ATAR Economics Units 3 & 4

Syllabus

Unit 4: Economic policies and management

The unit explores how economic policies and actions, such as fiscal policy, monetary policy and microeconomics policy operate in the pursuit of the Australian Government's economic objectives. Students examine the effects of the operation of policies in Australia using economic models along with recent economic data. Students apply the language, theories and tools of economics to develop a critical perspective on the Australian Government policy mix. 

In this guide, content taken directly from the syllabus is shown in purple.

Structural Change

A structural change is an economic condition that occurs when an industry or market changes how it functions or operates. 

For example, a subsistence economy may be transformed into a manufacturing economy, or a regulated mixed economy may be liberalized. A current driver of structural change in the world economy is globalization.

South Korea had an agricultural economy before the 1950s. During the 60s and 70s, it underwent structural reform and is now a tech economy. SK is about the 15th largest economy. 

Measures to improve productivity

Productivity measures output per unit of input, such as labor, capital or any other resource – and is typically calculated for the economy as a whole, as a ratio of gross domestic product (GDP) to hours worked. In other words, productivity measures out efficiently resources are being used.

Labor productivity- ratio of hours worked/GDP output

Multifactor productivity- ratio of all inputs/all output

The Business Cycle

The business cycle describes the rise and fall in production output of goods and services in an economy. Business cycles are generally measured using the rise and fall in real gross domestic product (GDP) or GDP adjusted for inflation.

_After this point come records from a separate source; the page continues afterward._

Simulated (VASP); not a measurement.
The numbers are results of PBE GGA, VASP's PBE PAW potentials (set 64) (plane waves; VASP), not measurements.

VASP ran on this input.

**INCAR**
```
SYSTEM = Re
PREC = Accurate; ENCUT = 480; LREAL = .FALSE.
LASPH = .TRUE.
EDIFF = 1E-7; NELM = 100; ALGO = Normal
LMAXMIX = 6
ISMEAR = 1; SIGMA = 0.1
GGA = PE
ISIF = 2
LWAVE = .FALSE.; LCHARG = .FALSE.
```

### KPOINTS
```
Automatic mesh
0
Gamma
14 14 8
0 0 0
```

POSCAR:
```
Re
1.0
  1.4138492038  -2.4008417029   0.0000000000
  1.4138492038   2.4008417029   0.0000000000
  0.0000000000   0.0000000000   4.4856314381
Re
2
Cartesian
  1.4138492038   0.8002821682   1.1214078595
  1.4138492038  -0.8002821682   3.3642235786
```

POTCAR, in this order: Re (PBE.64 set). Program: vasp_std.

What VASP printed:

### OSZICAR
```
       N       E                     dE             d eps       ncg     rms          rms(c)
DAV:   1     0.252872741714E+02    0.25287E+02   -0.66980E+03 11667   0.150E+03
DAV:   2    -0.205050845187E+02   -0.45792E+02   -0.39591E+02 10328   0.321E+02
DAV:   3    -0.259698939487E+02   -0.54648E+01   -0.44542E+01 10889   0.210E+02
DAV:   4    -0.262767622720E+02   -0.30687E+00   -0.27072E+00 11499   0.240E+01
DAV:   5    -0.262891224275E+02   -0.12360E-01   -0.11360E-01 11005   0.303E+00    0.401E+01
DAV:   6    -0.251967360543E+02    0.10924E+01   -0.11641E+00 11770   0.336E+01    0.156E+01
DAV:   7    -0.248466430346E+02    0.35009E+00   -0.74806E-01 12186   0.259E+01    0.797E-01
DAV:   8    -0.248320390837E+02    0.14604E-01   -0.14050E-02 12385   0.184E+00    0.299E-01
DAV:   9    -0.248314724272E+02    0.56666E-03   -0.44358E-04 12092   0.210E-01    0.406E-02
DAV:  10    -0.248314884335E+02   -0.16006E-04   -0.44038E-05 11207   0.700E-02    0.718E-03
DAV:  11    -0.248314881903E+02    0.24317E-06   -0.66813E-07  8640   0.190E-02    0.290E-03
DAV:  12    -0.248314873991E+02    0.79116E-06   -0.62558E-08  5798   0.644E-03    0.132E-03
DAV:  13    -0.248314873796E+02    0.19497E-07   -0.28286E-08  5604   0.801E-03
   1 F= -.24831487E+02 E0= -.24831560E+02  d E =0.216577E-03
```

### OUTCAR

The Aggregate Expenditure Model

In economics, aggregate expenditure is the current value of all the finished goods and services in the economy. It is the sum of all the expenditures undertaken in the economy by the factors during a specific time period. The equation for aggregate expenditure is: AE = C + I + G + NX.

Written out the equation is: aggregate expenditure equals the sum of the household consumption (C), investments (I), government spending (G), and net exports (NX).

The Aggregate demand and aggregate supply model

The upward-sloping aggregate supply curve shows the positive relationship between price level and real GDP in the short run.
The downward-sloping aggregate demand curve shows the relationship between the price level for outputs and the quantity of total spending in the economy.

Economic Policy Objectives

In Australia, the governments have a range of economic policy objectives. Some of these may conflict, and good economic management is often a balancing act between these different priorities: sustainable economic growth, low inflation (price stability of goods and services), low unemployment, equitable distribution of income, efficient allocation of resources.​

A major challenge in economic policy is time lags. These describe the time between when the government recognises, decides, implements and effects a policy change to address a problem. 

Fiscal Policy

Fiscal policy involves the government determining how to raise money (taxation) and how to spend it (the budget). The Australian Government Treasurer gives a yearly speech outlining the Budget, which Parliament must vote to approve. The key concern of fiscal policy is taxation vs. government services.

Monetary Policy

Monetary policy is a process where the supply of money in an economy is controlled in order to ensure stability in an economy. This is done by regulating the supply (printing quantity) of money and by adjusting the short-term borrowing cost. In Australia, monetary policy is determined by the Reserve Bank of Australia, who meet on the first Tuesday of every month to decide on interest rates. The key concern of the RBA is inflation vs. unemployment.